An Inconvenient Truth: We Need to Talk About Cyrus…

Tim Clarke 20th August 2019

Tim Clarke discusses Cyrus Christie and why he believes it’s essential we show empathy towards all players in the squad, not just those who are funny on social media.

Chris Anderson (a former footballer) teamed up with behavioural analyst David Sally in 2013 and wrote a book called ‘The Numbers Game”. They argued that there are two types of sports: strong link and weak link. In a strong link sport, the most decisive factor is how good your best player is. It’s why NBA teams with Lebron inevitably do well. He can run laps of the entire court, or at worst, pull an extra player out of defence. Football, on the other hand, is a weak link sport. What matters most is how good your worst player is.

The simple fact of the matter is that Cyrus Christie is our weak link. If an opposition can pressure our right defender, and sneak a cheap late goal, then it matters less how good Mitrovic is. Barring a renaissance in his career, Christie is not the man we need lining up at right-back if we are aiming for promotion. His case was dealt another blow by a solid Denis Odoi performance last week, and a very promising effort from Steven Sess at Huddersfield.

But that’s not the reason we need to talk about Cyrus. The actual truth is far more painful…

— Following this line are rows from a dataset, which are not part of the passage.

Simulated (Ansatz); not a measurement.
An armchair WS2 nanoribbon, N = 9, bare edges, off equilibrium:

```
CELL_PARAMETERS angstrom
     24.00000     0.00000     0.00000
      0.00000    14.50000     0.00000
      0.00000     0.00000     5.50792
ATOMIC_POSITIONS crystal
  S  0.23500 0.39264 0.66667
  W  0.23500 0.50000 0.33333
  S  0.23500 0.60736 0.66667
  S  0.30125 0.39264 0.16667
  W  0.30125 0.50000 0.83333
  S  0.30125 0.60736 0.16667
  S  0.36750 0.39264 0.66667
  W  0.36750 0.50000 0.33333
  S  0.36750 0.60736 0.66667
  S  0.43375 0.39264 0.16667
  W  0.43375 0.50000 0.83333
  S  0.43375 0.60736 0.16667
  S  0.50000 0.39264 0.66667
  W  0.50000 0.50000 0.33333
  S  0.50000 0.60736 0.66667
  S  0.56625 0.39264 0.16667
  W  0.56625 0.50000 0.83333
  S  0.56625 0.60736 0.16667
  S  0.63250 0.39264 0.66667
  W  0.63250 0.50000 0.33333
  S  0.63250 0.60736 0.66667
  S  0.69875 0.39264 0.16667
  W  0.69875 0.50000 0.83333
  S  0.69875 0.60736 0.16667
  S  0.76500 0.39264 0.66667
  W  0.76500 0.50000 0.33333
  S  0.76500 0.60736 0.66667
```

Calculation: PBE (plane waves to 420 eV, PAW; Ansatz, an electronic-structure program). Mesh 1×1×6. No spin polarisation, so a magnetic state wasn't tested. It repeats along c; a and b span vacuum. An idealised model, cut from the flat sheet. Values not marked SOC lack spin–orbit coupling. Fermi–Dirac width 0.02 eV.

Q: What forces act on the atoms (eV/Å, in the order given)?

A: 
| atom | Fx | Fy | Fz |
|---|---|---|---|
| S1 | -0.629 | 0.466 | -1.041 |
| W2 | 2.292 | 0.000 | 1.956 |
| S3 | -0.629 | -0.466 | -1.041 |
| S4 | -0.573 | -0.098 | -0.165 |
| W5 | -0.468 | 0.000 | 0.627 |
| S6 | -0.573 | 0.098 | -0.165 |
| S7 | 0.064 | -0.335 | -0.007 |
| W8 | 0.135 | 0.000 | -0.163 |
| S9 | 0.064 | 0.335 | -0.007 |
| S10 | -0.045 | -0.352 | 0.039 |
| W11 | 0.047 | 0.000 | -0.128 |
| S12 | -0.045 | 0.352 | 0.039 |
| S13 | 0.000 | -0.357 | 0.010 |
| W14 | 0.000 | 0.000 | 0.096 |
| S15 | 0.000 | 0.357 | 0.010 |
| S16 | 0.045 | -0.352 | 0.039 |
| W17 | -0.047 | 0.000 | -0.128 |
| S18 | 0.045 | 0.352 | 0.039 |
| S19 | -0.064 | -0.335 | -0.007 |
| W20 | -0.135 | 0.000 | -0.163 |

A few weeks ago, Ben Jarman wrote an exceptional piece praising Joe Bryan for his honesty about his mental health. It was one of the most read articles in Fulhamish history, and the comments on social media were unanimously in support of Joe. As they should be.

And yet.

In the very next breath, Christie is cursed and slated across Twitter, Instagram, and Facebook. Even his name on the bench evokes outrage. The inconvenient truth is that Cyrus Christie exposes something we might not like to admit; Hypocrisy, thy name is Fulham fans (this writer included).

If you read, Ben’s article and interpreted it to be about Joe Bryan in isolation, you have missed the point. It’s not about Joe. It’s about footballers. Even the ones you may not like.

It might be easy to show compassion to Bryan, because he’s funny on twitter, likes Fortnite and has performed well for us. Let’s ignore for the moment that Christie’s main social media (and real life) activity is focused on raising money for the disenfranchised and volunteering at Soup Kitchens. After all, unless he knows his way around a meme, that’s all irrelevant.

Christie’s Twitter feed, which has not made me laugh once!

However, if you show compassion and empathy to Joe, and not Cyrus, don’t fool yourself into thinking you’re a good bloke. Hell, I’m sure Jeffrey Epstein showed compassion to the people he liked. The true measure of a person is how well he treats people when he might not feel like it. This hits at the heart: I had to have a long hard look at myself, and the way I have spoken and written about Christie after reading Ben’s article. I didn’t come out favourably…

Whilst I believe Cyrus would walk into most Championship sides, I don’t think Cyrus Christie should be starting for Fulham – a club gunning for automatic promotion. Coming off the bench, sure. But long term, we need someone else there. You may disagree with me, and that’s fine. However, it’s not fine to inflame a powder-keg by blowing up on your socials every time his appears on the bench. It’s not fine to abuse his sister if you cross paths on matchday. It’s not fine to wait till he opens up about his stress and anxiety before we finally cut him a break.

If Joe’s wellbeing matters, then Cyrus’ wellbeing matters too. You can’t have it both ways.